Cold dishes for Chinese New Year's Eve dinner
Chinese New Year's Eve dinner is an important Spring Festival tradition for Chinese families. It signifies togetherness, wealth and hope for the future.
Shanghai locals place a strong emphasis on Chinese New Year's Eve dinner, consuming cold dishes, hot dishes, and dim sum. The dinner is not just about quality ingredients but also about the flavor, appearance, and meaning behind the food.
Sliced Cold Chicken
This staple cold dish on Shanghai New Year's Eve dinner tables, also known as the "meeting dish", is gold in color with white meat and tastes tender and delicious. The Chinese word for "chicken" sounds like the word for "auspicious", symbolizing good luck and prosperity. It is common to give children chicken wings, which symbolize flying high and achieving success.
Sixi Spongy Wheat Gluten
Sixi kaofu, or sixi spongy wheat gluten, is made by fermenting and steaming wheat flour to produce gluten, often mistaken for a soy product due to its honeycomb-like appearance. The name of the food sounds like "relying on a husband" in Chinese, symbolizing the hope that male members of the family will achieve greater success in the coming year. The spongy wheat gluten is combined with day lilies, edible tree fungus, and peanuts, which together are the four ingredients forming sixi or literally the "Four Happinesses". The dish has a rich and aromatic sauce and a chewy, crispy texture. The sweet, salty, and fresh sauce explodes in the mouth when eaten, satisfying the sweet tongues of Shanghai locals.
Shanghai Salad
Diced potatoes and sausage, along with peas, are mixed with egg yolk and salad oil and stirred in one direction until they can hold up chopsticks, resulting in a childhood delicacy. Foreign salads just can't compare!
Jellyfish Salad
This dish is not only affordable but also delicious. The crispy texture of jellyfish and shredded radish, without the need for excessive seasoning, is enhanced by the aroma of scallion oil, making it irresistible.
Shanghai Deep-fried Fish
If your Shanghai friends invite you to eat "baoyu", be sure to clarify because it's likely not abalone they are referring to but a local specialty known as Shanghai Deep-fried Fish. The Shanghai New Year's Eve dinner menu is simply not complete without this sweet and fragrant dish. Its Chinese name literally means "abundance every year" and it conveys a sense of bursting with success.
Sweet and Sour Spareribs
For Shanghai locals who love rich and flavorful dishes, sweet and sour spareribs are a must! It's tender, succulent, sweet, and sour, boasts a perfect balance of lean and fat, is glazed with a shiny red sauce and sprinkled with white sesame seeds. Its delicate texture makes it a favorite among young and old alike.

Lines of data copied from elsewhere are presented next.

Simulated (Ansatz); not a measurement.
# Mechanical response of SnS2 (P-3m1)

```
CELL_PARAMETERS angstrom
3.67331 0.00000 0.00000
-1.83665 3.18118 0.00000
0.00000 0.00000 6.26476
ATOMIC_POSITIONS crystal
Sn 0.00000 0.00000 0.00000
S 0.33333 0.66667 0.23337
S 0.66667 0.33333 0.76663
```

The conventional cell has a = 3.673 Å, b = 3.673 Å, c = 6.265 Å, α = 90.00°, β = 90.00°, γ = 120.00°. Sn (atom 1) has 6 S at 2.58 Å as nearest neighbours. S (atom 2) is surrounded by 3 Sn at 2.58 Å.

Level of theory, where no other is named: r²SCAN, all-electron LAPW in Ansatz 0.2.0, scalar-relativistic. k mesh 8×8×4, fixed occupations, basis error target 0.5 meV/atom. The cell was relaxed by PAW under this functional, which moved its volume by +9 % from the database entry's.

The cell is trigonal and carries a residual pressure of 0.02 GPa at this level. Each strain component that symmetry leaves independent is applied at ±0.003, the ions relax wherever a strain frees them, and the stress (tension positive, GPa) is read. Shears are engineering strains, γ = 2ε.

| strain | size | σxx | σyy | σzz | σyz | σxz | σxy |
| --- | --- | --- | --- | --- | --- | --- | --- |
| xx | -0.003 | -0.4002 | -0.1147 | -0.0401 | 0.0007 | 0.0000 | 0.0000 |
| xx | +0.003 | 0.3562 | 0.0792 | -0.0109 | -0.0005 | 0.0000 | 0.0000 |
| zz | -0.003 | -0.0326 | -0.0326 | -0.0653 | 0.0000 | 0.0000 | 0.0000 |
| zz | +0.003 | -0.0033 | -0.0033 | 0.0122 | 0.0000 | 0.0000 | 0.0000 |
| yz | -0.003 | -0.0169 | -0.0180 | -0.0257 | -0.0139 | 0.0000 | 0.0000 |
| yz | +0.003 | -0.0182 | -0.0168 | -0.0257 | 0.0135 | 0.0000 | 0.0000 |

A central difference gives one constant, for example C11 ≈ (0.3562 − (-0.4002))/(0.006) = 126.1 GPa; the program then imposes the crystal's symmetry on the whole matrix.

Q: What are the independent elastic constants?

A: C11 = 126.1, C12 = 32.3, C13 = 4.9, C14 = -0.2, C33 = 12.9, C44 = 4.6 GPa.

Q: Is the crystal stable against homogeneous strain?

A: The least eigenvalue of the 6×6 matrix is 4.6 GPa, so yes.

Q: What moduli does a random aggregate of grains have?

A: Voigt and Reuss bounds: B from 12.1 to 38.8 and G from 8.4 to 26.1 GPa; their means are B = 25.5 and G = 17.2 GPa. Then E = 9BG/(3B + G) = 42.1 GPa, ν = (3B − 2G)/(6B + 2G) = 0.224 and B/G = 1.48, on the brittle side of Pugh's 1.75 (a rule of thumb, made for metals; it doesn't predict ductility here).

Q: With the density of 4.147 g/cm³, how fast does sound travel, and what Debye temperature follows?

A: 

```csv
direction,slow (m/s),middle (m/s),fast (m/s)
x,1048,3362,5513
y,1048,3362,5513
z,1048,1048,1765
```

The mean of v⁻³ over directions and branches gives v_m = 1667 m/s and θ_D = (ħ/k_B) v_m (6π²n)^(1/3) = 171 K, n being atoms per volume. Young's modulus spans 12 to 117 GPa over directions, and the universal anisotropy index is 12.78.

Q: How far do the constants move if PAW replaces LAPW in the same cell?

Steamed Dried Salted Marine Eel
This is a popular New Year's Eve dish among those from Ningbo, Zhejiang province residing in Shanghai. Only after the eel has been dried by the northwest wind does it possess its signature unique and fragrant flavor. The dish requires no additional seasoning; simply steam it, then tear it into strips by hand and enjoy its natural and fresh taste. Some people like dipping it in vinegar.
Glutinous Rice with Red Dates
Due to its appearance, glutinous rice with red dates is also known as the "smiling mouth", symbolizing a year filled with joy.